Summary: 'Rooms' is a fiction novel by James Rubart, and tells the story of a man who has fled from his past, his God, and himself. What he doesn't know, is that God doesn't give up that easily. Through a set of mysterious and bizarre circumstances, Micah is brought back to face what he thought he buried, and to find freedom. Note: Though this book is a work of fiction, the author intends it to be a sort of devotional as well, teaching readers his beliefs on christianity. Christian and non-christian readers should take this into consideration.
Writing Style and Reading Experience: In the beginning, the way the author described certain characters annoyed me. A woman the looked like Oprah? Come on. But it didn't really matter, so I kept reading. Descriptions like this litter the book, as well as titles of various movies, books, American food chains and stores, etc. I didn't like the advertising, but it wasn't that bad as the story soon distracted me from it. As for the story itself- I could not put this book down. Dishes and the kitchen floor have suffered because of this. It was unique and refreshing, a real breath of new air. I loved it. Micah was real and I could relate to him in many ways. Some characters, like Julie, did fall flat, so I didn't feel much emotion for her.

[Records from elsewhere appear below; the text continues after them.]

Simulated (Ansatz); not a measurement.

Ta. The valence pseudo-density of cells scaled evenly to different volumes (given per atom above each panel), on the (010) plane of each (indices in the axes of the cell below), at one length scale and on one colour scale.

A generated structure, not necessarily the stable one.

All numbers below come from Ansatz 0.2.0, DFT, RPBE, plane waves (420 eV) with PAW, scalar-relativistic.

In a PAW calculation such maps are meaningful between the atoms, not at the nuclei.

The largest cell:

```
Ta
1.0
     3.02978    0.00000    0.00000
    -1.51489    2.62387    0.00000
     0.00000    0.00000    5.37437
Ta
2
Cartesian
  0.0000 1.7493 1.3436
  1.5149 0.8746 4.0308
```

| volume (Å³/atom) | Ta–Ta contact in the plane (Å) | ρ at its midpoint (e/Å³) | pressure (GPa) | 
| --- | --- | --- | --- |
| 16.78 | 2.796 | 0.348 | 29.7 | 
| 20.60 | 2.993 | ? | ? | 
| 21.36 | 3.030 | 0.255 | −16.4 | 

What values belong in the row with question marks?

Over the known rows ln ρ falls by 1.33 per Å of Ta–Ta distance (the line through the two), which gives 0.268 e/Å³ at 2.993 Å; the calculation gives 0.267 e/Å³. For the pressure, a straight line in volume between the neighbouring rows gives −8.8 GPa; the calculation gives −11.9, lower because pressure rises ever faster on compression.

Theological Disputes and Observations: Readers should know that this is a christian fiction novel, and it gives you a heavy dosage. Also, the author is quite clearly a charismatic, so parents and others may want to consider that before buying or borrowing. One part did bother me greatly: In a scene where Jesus sees all the movies Micah has watched, after it is through, He picks up a copy of 'Braveheart' and tosses it to Micah saying 'This is a good one.' I think this is highly presumptuous of the author, since many christians would not agree, not to mention the Bible. Also, it's blatant advertising. There was no need for it whatsoever. Many christians may differ from the theology taught here, so I would advise them to check into it. It's not your standard stuff, and I'm still trying to work it out, as the author walks a fine line.